The court gave no date as to when the decision by the panel of five judges, among them Chief Justice Sundaresh Menon, would be delivered. The other four judges hearing the case were Judges of Appeal Judith Prakash and Steven Chong, as well as Justices Chua Lee Ming and Kannan Ramesh.

Speaking to the media outside the hearing, Dr Tan said it was a “fair hearing”. He added: “Singaporeans must fully understand the issue, not just accept (it). If, in the end, we are found to be wrong, then we accept it. That’s what democracy is about — the exchange of ideas. But if we are right, then the Government must also accept it.”

He filed the appeal to the apex court after his earlier legal challenge was dismissed on July 7.

After changes to the Elected Presidency (EP) scheme were passed, a reserved election will be triggered for a particular race that has not seen an elected representative for five consecutive terms.

The Government, on the advice of the Attorney-General’s Chambers (AGC), started counting the five terms from Dr Wee Kim Wee’s presidency.

The late Dr Wee was the first President to wield the powers of the elected president, as the scheme was introduced during his term in 1991.

But Dr Tan has argued that it was unconstitutional to start the clock from Dr Wee’s term, as the former President had not been elected by the people, among other things.

Instead, the Government should have started counting from the popularly-elected Mr Ong Teng Cheong, who succeeded Dr Wee. This would make it four terms since the Republic has had an elected Malay President.

Earlier this month, Justice Quentin Loh dismissed Dr Tan’s case. The judge ruled that after amendments to the EP scheme were passed, Parliament was “entitled ... to specify President Wee’s last term in office as the first term” of office of the President for the purpose of the reserved election.

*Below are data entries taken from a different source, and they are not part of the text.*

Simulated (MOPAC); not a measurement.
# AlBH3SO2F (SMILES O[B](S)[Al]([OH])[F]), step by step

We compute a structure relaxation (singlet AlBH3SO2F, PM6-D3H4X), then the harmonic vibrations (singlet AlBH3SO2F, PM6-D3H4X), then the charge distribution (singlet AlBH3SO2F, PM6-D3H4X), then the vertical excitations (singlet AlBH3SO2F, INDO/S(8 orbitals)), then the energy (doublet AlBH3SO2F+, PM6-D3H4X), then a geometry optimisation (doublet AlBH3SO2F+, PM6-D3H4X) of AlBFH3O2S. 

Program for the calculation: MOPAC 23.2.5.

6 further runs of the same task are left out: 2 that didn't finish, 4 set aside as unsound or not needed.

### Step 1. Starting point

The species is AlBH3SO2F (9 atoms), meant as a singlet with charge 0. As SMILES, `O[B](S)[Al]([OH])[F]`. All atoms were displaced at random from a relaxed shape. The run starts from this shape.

At the hearing on Monday, Dr Tan’s lawyer, Senior Counsel Chelva Retnam Rajah, argued that the lower court had wrongly applied the definition of “President” as being both an appointed and elected head of state. Rather, it should be the latter, he said.

Mr Rajah noted that following the introduction of the EP scheme, the definition of a “President” has switched from being appointed by Parliament to one that is elected by citizens of Singapore.

On this basis, the counting of terms should begin from Mr Ong’s term and that of his successors, he said.

He added that Parliament had “mistakenly” taken the position that Dr Wee was an elected President, and the lower court had erred in ruling that Parliament had not acted “under a mistake of law” in taking Dr Wee’s term as a starting point.

“If (Prime Minister Lee Hsien Loong) selected (the term of) President Wee (as the starting point) ... on the basis that he received legal advice that President Wee is the first elected President, then it’s not a policy decision. It’s a decision based on legal advice,” said Mr Rajah.

The lawyer also argued that since the purpose of triggering the reserved election is to “remedy a lack of diversity outcome” from an open election, counting of the terms should start with Mr Ong’s presidency.

Given that Dr Wee was not elected, his presidency “is irrelevant to whether the electoral process has produced community diversity”, he added.

In his counter-arguments, Deputy Attorney-General Hri Kumar Nair reiterated that Article 164 of the Constitution “clearly gives” Parliament full discretion to decide which Presidential term would be chosen as the “first term”. The provision does not in any way limit Parliament’s choice to a particular President or to popularly-elected Presidents, he said.

Rather, the real issue was whether Article 19B limits Parliament’s discretion under Article 164 in any way, said Mr Nair, who is also a Senior Counsel.

Article 19B(1) reserves a Presidential Election for a community after a five-term hiatus defined in terms of individuals who “held the office of President”.

Mr Nair said: “It does not impose further requirements on how these individuals came to hold office, or the length of their Presidential terms.”

He added that on plain reading of the constitutional provisions, Parliament was entitled to specify Dr Wee’s last term as the “first term”, and start counting from there. He also stressed that Parliament’s decision was a policy decision, based on policy reasons “which have nothing to do with the questions of constitutional interpretation before the Court”.

Mr Nair also took issue with Dr Tan’s arguments that Parliament’s decision should be considered void as it is irrelevant and based on “wrong” legal advice given by the AGC.

Mr Nair pointed out that Parliament had passed the amendments to the EP scheme in agreement with PM Lee’s intention to specify Dr Wee’s last term as the “first term” under the hiatus-triggered model.

On Nov 8 last year, during the debate on the proposed amendments, Mr Lee told the House that based on the Attorney-General’s advice, Parliament will “start counting from the first President who exercised the powers of the Elected President, in other words, Dr Wee Kim Wee”.

Mr Nair argued that Dr Tan also had “no basis” to conclude that the Attorney-General’s advice is wrong, as he “does not know what questions were referred for advice, or what the advice was”.

He added: “It is particularly fallacious to assume the correctness of Dr Tan’s) interpretation and on that basis assert that the Attorney-General was wrong.”